Environmental activists took the opposite view, criticizing BLM's proposal as insufficient to protect human health and the environment from the consequences of hydraulic fracturing, a technique used in oil and natural gas extraction. Many groups and individuals said fracking should be banned altogether.
The proposed rule focused especially on testing for well integrity, disclosure of chemicals, and tracking of use and disposal of water and wastewater (2013 WLPM, 5/22/13).
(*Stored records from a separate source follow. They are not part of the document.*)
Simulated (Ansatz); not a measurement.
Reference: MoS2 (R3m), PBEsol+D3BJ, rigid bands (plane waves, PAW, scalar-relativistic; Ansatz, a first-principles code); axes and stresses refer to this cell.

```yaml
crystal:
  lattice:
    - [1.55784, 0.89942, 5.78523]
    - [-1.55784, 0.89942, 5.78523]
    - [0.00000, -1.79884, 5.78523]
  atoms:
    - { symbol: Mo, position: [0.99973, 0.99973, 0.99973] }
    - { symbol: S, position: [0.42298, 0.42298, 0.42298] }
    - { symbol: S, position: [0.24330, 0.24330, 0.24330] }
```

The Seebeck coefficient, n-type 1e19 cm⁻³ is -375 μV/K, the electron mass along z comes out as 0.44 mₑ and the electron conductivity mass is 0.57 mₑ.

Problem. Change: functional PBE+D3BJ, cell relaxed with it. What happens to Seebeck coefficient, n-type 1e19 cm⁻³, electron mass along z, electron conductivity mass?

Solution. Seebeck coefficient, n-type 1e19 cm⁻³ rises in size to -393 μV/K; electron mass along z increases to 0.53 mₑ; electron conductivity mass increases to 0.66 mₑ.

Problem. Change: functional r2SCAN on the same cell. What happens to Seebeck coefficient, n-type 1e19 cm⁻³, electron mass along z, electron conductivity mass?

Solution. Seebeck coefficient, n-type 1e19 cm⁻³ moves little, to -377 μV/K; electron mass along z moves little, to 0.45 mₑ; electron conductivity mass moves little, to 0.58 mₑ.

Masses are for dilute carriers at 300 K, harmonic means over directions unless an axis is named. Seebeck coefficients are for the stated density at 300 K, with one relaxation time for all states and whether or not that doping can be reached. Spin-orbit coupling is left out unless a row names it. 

States already regulate hydraulic fracturing, or fracking, on federal as well as other lands within their borders. The BLM proposal, as revised in May, would include a variance for state or Indian tribal regulations that meet or exceed federal standards. The variance plan did not mollify industry groups, which again described the plan as a duplicative layer of costly regulations.
Interior Secretary Sally Jewell has said BLM, an Interior Department agency, will complete the rulemaking this year.
The American Petroleum Institute, an industry group, said BLM was proposing regulations for the wrong reasons.
“BLM is attempting to justify new regulations based solely on perceived 'public concern,' not on actual data or agency experience administering oil and gas leases on federal and Indian lands. This is arbitrary and capricious agency action,” API said.
The regulations will cost industry anywhere from $30 million to $2.7 billion a year, API said, citing an analysis by the consulting company Advanced Resources International Inc. “Even on the low end, this estimate is substantially higher than the BLM's, which assumes annualized costs to industry, without empirical support, of only about '$12 [million] to $20 million,' ” the association said.
Another cost estimate was offered in comments filed by the Independent Petroleum Association of America and Western Energy Alliance, joined by several other industry associations. A study for IPAA and Western Energy Alliance put the annual cost to industry at $345 million. That study said the cost per well would be $96,913, not the $3,138 to $5,011 that BLM estimated.
“The economic analysis for the proposed hydraulic fracturing rule is woefully deficient,” IPAA and Western Energy Alliance said. “As previously discussed in our comments on the substantive provisions of the rulemaking, BLM has underestimated the costs of virtually every aspect of the proposed rule.”
Mass mailings of form letters written by environmental advocates constituted the great majority of the comments filed on the BLM proposal. Advocacy groups said the proposed rule should be strengthened to increase disclosure of chemicals, forbid open-air wastewater pits, tighten other technical requirements, and keep drilling farther from national parks.
Food and Water Watch and 350.org both advocated a complete ban on fracturing on federal lands, largely out of concern for greenhouse gas emissions. The groups submitted letters on behalf of thousands of individuals.
The Natural Resources Defense Council similarly submitted variations of a letter that urged “putting our most sensitive public lands off-limits to any oil and gas development. Secondly, do not let development proceed on other lands without smart, comprehensive regulations for all forms of well stimulation, including fracking, that will protect our air, water, wildlife and human health.”
Fourteen California state legislators, all Democrats, sent a letter asking BLM to expand the proposed rule to cover not only hydraulic fracturing but also all forms of well stimulation. The lawmakers especially expressed concern about acid stimulation, which injects acids into a geologic formation to improve oil or gas flow.